Far right ‘not growing’, says Garda Commissioner, as number of protests halves

Drew Harris defends decision not to move more firmly against roadblock anti-immigration protesters

The far right has failed to grow in Ireland, bucking trends seen in other European countries, and gardaí will not “fall into the trap” of its “playbook”, Garda Commissioner Drew Harris has said.

He added robust policing tactics – such as those called for from some quarters to clear anti-immigration roadblocks – had been used by European police forces and had “not been successful”.

New figures obtained by The Irish Times show the number of anti-immigration protests being held in Dublin, where the majority of such events take place, has halved in recent months, from about nine events per week at their peak early in 2023. In the near eight-week period to February 23rd, some 73 anti-immigration protests were held in Dublin, according to the Garda data. However, in the three months since then, 54 protests have been held. Gardaí believe members of the far right are hijacking anti-immigration protests in some areas.

Releasing the figures, which contradict the narrative that protests were increasing, Garda Headquarters said there was a “constitutional right to the freedom of assemble and freedom of speech, subject to statutory provisions”. Any Garda response to protest events was “in keeping with a community policing model and graduated policing response” taking into account public safety, legislation and human rights.


Minister for Justice Simon Harris said it was “not for us to second-guess” the decisions made by frontline gardaí when they were on the ground dealing with complex forms of protest. However, he described as “abhorrent” the scenes witnessed at the Airways Industrial Estate, Santry, north Dublin, at the weekend. Anti-immigration protestors blocked the entrance to an industrial unit there, preventing international protection applicants being moved in, while waving the Tricolour.
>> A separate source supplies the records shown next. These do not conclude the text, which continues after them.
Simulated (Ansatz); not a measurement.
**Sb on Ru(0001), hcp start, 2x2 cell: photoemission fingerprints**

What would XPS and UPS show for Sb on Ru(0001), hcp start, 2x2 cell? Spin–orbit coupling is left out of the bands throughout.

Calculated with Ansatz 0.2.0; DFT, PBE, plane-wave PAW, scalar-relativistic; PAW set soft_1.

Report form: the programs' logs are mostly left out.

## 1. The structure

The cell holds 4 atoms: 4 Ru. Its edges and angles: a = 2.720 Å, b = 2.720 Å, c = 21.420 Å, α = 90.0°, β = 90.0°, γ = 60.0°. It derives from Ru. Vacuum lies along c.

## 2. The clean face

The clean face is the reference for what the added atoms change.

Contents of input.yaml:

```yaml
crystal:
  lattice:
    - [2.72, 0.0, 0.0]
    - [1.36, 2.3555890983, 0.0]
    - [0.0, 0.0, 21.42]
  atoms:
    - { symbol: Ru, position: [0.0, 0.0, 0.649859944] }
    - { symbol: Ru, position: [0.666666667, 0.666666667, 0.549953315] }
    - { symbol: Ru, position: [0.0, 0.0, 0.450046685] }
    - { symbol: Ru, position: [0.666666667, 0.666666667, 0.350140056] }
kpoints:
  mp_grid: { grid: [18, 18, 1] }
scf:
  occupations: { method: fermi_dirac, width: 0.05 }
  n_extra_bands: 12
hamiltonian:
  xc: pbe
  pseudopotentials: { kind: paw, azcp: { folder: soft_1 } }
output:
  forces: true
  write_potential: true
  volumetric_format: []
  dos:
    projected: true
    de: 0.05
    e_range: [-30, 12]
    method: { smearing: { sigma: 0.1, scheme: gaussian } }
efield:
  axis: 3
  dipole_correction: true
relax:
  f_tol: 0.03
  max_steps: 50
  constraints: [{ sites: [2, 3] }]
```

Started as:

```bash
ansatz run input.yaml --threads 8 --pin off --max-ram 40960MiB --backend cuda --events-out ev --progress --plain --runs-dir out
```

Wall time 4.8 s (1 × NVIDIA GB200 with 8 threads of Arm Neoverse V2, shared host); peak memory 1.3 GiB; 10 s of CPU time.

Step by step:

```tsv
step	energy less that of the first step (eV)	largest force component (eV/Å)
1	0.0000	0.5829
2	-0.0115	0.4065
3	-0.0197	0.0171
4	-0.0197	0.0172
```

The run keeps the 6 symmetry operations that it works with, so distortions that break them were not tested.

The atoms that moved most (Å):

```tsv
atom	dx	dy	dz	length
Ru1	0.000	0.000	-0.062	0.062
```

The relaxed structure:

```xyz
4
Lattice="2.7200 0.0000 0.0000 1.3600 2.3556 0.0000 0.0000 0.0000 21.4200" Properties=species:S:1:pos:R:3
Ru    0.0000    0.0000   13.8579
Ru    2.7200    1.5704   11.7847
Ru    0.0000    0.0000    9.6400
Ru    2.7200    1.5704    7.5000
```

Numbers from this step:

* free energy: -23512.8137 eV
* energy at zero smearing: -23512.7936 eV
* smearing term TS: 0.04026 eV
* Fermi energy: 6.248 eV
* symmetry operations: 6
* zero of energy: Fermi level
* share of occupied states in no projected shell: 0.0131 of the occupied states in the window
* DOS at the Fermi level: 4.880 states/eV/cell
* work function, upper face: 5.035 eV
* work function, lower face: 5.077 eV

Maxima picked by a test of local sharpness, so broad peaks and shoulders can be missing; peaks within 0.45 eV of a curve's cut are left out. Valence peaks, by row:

“To see that flag hijacked by a very small number of individuals – who do not speak for Ireland, who have no democratic mandate – is really despicable and should be called out of such,” Mr Harris said.

The commissioner defended the decision by gardaí not to dismantle a roadblock erected by protesters in Inch, Co Clare, last week and the similar action in Santry, which was continuing last night. He said any direct and immediate policing action could create “a well of bad feeling” towards foreign nationals being moved into those areas. Instead, the Garda had to take a strategic and long-term approach, which kept the peace and fostered integration.

Using the roadblock in Inch as an example, he said the situation on the ground had been “overstated” by the media. In reality, within 24 hours of it being erected – to block access to a hotel asylum seekers were being moved to – solutions were being reached locally about its dismantling. Over the following days a resolution unfolded gradually, which he believed was much better than gardaí moving in very robustly and creating the “crisis” the far right was seeking.

The commissioner also denied reports the Garda had somehow facilitated protesters in Inch in gaining access to a bus so they could count the number of foreign nationals on board. While law-breaking would be investigated, gardaí were determined not to over-react, as the far right hoped for in a bid to bolster their small numbers.

“Across Europe we have seen a growth in the far right that hasn’t actually been replicated in Ireland,” he said, adding numbers in the Republic remained “small” and were not growing. However, the Garda was still “very mindful” of the threat posed by far right and it was clear they had a two-part “playbook”. Firstly, they wanted to “act on local fears, local concerns” and “gather up a crowd”. Secondly, a “classic part of their playbook” was to seek “an over-response” from the Garda.

“Confrontation, which plays into their [the far right’s] hands, is a trap we’re not falling into,” the commissioner said, speaking at a policing event in Dublin Castle on Monday. He added a Garda presence had been deployed to Santry, where some protesters had a “malign purpose”. The Garda was seeking to dispel “the fears and myths that are being propagated” and was liaising with the local community.

At the same time, specific criminal investigations were under way into priority suspects on the far right, which the commissioner referred to as “the persistent perpetrators of the hate message”. However, “hundreds” of international protection applicants had been successfully housed in a wide variety of locations in the last week with no objections.